In quantum mechanics no less than any other aspect of physics, the Simple Harmonic Oscillator is an extremely important system. In quantum mechanics, though, it leads to the 'zero-point energy', a common source of confusion among novices (and back when quantum mechanics was new, everyone was a novice).

The potential of the SHO is Aω²x²/2 + V, where V is the minimum of the potential, ω is the angular frequency associated with the oscillator, x is the parameter that's oscillating (position is a common case), and A is a constant. Note that though V is most often set to 0, this is merely a convention, and the value put here does not change any observable aspect of the system (this property is called Gauge Symmetry).
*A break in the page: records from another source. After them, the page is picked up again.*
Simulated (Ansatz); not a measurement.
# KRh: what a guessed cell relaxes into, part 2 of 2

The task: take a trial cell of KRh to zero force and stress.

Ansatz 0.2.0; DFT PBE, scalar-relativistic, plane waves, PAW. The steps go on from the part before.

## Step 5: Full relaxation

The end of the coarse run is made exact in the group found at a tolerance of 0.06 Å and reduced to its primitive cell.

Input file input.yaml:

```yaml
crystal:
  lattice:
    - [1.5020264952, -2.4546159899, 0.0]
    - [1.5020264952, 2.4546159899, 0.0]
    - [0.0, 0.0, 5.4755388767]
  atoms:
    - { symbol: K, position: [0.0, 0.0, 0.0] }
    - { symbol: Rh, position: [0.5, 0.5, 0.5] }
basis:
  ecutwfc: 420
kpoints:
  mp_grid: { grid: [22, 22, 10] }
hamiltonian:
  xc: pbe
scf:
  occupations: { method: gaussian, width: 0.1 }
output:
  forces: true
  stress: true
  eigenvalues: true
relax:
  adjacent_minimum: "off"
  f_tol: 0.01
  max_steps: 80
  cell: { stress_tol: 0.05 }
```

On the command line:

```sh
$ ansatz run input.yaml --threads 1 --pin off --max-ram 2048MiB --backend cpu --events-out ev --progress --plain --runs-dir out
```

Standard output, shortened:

Just as with any other potential, the set of energy eigenstates (i.e. special states with precisely defined energy) of this potential spans the space of wavefunctions (i.e. states in general). That is to say, any conceivable state of the SHO can be expressed as a linear combination of states with definite known energies.

"So what?" you ask. Well, it turns out that the energy eigenvalues are

E_{n} = V + (n + 1/2)ℏω;

where ℏ is Dirac's constant, and each eigenvalue is labelled by n, and n is a nonnegative integer. This means that the minimum energy of the SHO is not the minimum of the potential, V, but V + ℏω/2. This is the zero-point energy.

What does this mean for energy extraction? Nothing. Ab-so-lute-ly nothing. You can't extract this energy, since there is no state with lower energy. Remember what I said about 'any conceivable state' up above. It does have a variety of implications for other things, principally that the mean kinetic energy and potential energy energies are nonzero; but that doesn't mean they can be gotten out without taking apart the oscillator^{1}.

Still, this freaked theoretical physicists out for quite a while, especially when it came time to quantize the electromagnetic field. You see, the electromagnetic field can be expressed as a sum of an infinite number of harmonic oscillators, one for each wavevector (read: frequency and direction). Having the ground state (one with no photons) have not only some energy but actually an *infinite amount of energy* really bothered them. Now, from a practical point of view, it made no difference, as energy in itself doesn't do anything^{2}, it's only *differences* in energy. The more pragmatic and less timid theoretical physicists simply chose the arbitrarily-set minimum of the potential, V, not to be 0 but rather be -ℏω/2. Thus, the total ground state energy was 0, and they could go with their business. Eventually, when their predictions ended up correct, the furor died down a bit.

As far as the public was concerned, though, the damage was done. The concept of 'zero-point energy', some energy that was at all points in space, just sitting there with no one using it, had leaked into the collective popular science consciousness. Ever since, we have received claims of 'harnessing the zero-point energy' from people who confuse Energy with Power, or think they've found a new solution of the SHO which has less energy than V + ℏω/2.

Recent experiments with attempts to find regions of negative energy (mentioned in the previous writeup) necessarily use the zero-point energy, but even in that interpretation, nowhere was the zero-point energy of the photon field *extracted*; merely it was observed to have an effect.

Also note that any bound state has a zero-point energy, but the SHO of the photon field is the one that gets most of the attention. Why? For most other bound states, V is selected so that it is 0 at all points infinitely far away from the points of interest. If the state is truly bound, that means that the energy of the system is less than V at infinity: 0. For example, the zero-point energy of the hydrogen atom is -13.6 eV. A negative zero-point energy is unexciting to the average person, but it's basically the same. The only reason this isn't done for the SHO is because the potential diverges at infinity, so that convention is impossible.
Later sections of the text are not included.